Touring Ellis & Ellis Signs Systems is a touch surrealistic.  Familiar symbols are everywhere in unfamiliar places.  A sign never seen outside of an airport points the direction to rentals cars, a luminescent “Golden 1” straddles a huge worktable, a sculpted plastic pillar bears the name “Mikuni.”  Fifty employees of the factory make these and other signs everyone everywhere from the Bay Area to Reno sees every day.  Probably no company’s work is more noticed and at the same time less recognized.

Ellis & Ellis Signs Systems is a family-owned business, the first Ellis being father Burr, who founded the company in his home more than 40 years ago as a moonlighting venture to his job as an insurance agent.  “I like to hunt, and you know, when you’re married with kids, money for that was a little hard to come by,” says Burr, who worked in insurance for 17 years.  “I started off building billboards.  In those days you could build about anywhere.  Permits weren’t that hard to get.”

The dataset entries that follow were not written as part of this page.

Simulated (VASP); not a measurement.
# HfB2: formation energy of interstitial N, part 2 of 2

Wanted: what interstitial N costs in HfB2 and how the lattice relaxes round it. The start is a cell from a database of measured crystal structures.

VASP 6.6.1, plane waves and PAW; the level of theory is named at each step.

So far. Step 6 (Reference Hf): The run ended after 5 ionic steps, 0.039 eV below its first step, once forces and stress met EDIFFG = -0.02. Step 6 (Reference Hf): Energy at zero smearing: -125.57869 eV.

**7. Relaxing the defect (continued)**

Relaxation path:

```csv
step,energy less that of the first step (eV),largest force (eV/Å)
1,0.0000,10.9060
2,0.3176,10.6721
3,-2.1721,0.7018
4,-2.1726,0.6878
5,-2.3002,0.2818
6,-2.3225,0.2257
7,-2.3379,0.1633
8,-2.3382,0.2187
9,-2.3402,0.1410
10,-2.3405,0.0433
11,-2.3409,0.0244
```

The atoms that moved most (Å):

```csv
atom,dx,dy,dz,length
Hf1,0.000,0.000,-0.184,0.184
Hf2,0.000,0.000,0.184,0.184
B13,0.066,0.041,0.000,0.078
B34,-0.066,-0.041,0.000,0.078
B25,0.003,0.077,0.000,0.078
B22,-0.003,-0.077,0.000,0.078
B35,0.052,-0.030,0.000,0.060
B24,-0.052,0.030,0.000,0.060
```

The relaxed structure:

If building billboards seems a stretch from insurance agent, consider also Ellis & Ellis Signs Systems offers expertise in mechanical and electrical engineering, architecture, heavy construction, masonry, computer graphics, and metal, plastic, and glass sculpting.  “Just learned by experience,” Burr says of his mastery of this steep learning curve.  He mentions that his upbringing in a family of tradesmen conferred some bits of information (such as how to build a house from scratch) that proved to be useful to his business.

The second Ellis is son Bret.  From childhood, he took to sign-building like a Kennedy to politics.  Even while attending college full-time, Bret worked at the company 40 hours a week, and it is not surprising that he believes the secret of good management is, “Never ask your employees to do something you wouldn’t do yourself.”  In a business that requires the teamwork of highly specialized and diverse technicians, craftsmen and tradesmen, employee loyalty is synonymous with success, says Bret.  Of course, there are some jobs employees do that Burr and Bret would but can’t.  Creating glass lettering for neon is one.  Designing signs is another.  “Between the two of us, we couldn’t draw a box,” Bret said.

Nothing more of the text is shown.